Broussard summarized four paths forward: (1) use free cash and stabilization to cover $500,000–$700,000 of reductions and bridge the gap with one-time revenue, (2) seek a property-tax override that would permanently raise the levy, (3) convert municipal solid-waste services to an enterprise fund to recover roughly $600,000 now supported in the general fund, or (4) require sustained reductions across town and school budgets. On the solid-waste option he said converting to an enterprise fund would "redirect $600,000 back into the general fund" and close a portion of the shortfall, but warned residents sometimes perceive an enterprise fee as an added tax even if the overall tax burden does not fall.

On benefits and environmental mandates, Broussard flagged large projected increases: he said retirement and pensions were trending about 9.7 percent, health insurance was forecast in the presentation at 10 percent but he told the committee the town was "told to expect a 15" and that initial vendor quotes had been as high as 28.7 percent. He also described MS4 stormwater permitting as a federal requirement affecting public works costs and presented a 5-year capital plan that totaled roughly $4.5 million before applying funding sources; he said roughly $1.4 million of that plan would be borrowed and about $3.278 million would come from CPC or other sources.

Superintendent Dr. Jay Cummings presented the school department's initial reduction-budget planning and the likely school share of the townwide shortfall. Cummings said the schools are expected to absorb about $1.5 million of the roughly $1.7 million gap identified for fiscal 2026. "We're talking about a reduction from what we have now of about 36 staff members," Cummings said, adding that such cuts would increase class sizes and reduce programs over time. He also said his "first draft has us at 21.3 FTE" as an initial restructuring number and later described an initial projection that about 10 positions would qualify for unemployment benefits depending on resignations and retirements.
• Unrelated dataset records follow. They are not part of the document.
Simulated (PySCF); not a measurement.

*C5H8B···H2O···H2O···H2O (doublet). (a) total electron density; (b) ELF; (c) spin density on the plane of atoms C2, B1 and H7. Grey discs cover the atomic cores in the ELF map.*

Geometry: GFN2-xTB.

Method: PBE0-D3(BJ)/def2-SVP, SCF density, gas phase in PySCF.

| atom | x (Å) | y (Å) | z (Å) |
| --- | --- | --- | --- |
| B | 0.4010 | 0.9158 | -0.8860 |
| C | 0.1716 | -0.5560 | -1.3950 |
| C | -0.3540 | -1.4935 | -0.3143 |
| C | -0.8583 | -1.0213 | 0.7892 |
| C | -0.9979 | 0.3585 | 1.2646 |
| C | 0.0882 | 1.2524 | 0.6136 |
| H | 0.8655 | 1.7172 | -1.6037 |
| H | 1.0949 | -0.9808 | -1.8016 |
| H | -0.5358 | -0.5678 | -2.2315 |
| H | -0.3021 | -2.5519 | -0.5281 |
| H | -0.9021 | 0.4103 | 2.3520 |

Cummings warned of longer-term compounding effects: larger class sizes and fewer supports could reduce the district's attractiveness and increase out-of-district placements, which would further pressure the budget. He emphasized efforts to prioritize early grades and to minimize direct layoffs by making use of anticipated retirements and resignations where possible. Cummings said he would return with a more detailed reduction plan at the next committee meeting and expected to present to the finance committee on Feb. 26; he urged transparency and advance communication with affected staff.

Both presenters described an OPEB (other post-employment benefits) funding move in the capital plan: a proposed $300,000 capital contribution to OPEB in order to improve the town's bond posture and reduce long-term OPEB costs. Broussard said funding at recommended levels could "save $20,000,000 on our OPEB expenses" over the long run if sustained as projected.

The committee and presenters repeatedly framed the town as "override dependent"—Broussard and several committee members noted that recent budgets have relied on overrides and that the town has limited options when state aid and fixed costs diverge. Several committee members pressed for clear, itemized budget documents and line-item reconciliations; Dr. Cummings agreed to produce a reconciled view of school actuals and offsets to make the relationship between the school need and other revenue lines clearer.

Votes at a glance

- CPAC liaison: Leora Brown nominated and unanimously appointed as the committee's CPAC liaison. (Motion carried unanimously.) - Minutes: Committee approved minutes for Jan. 21, 2025. (Motion carried.) - Warrants: Committee approved warrants 30 and 31. (Motion carried.) - Policies: The committee accepted policy KDCB (website and social media) and policy KF (community use of school facilities) as second readings, accepted JEB (entrance age) with clarifying edits, and voted to delete policy KF‑E1 (fee application form). (All motions carried.)

What happens next

Superintendent Cummings said he will circulate a more detailed reduction plan before the committee's next meeting and meet with staff who could be affected on a preliminary basis prior to February vacation. Broussard said the town will continue to refine revenue estimates (health-insurance rates, Chapter 70 state education aid and other receipts) over the coming weeks and that any final budget package will be subject to the finance committee, select board and ultimately town-meeting and, if applicable, ballot approval for an override. The committee scheduled further budget review and a school update for its next meeting.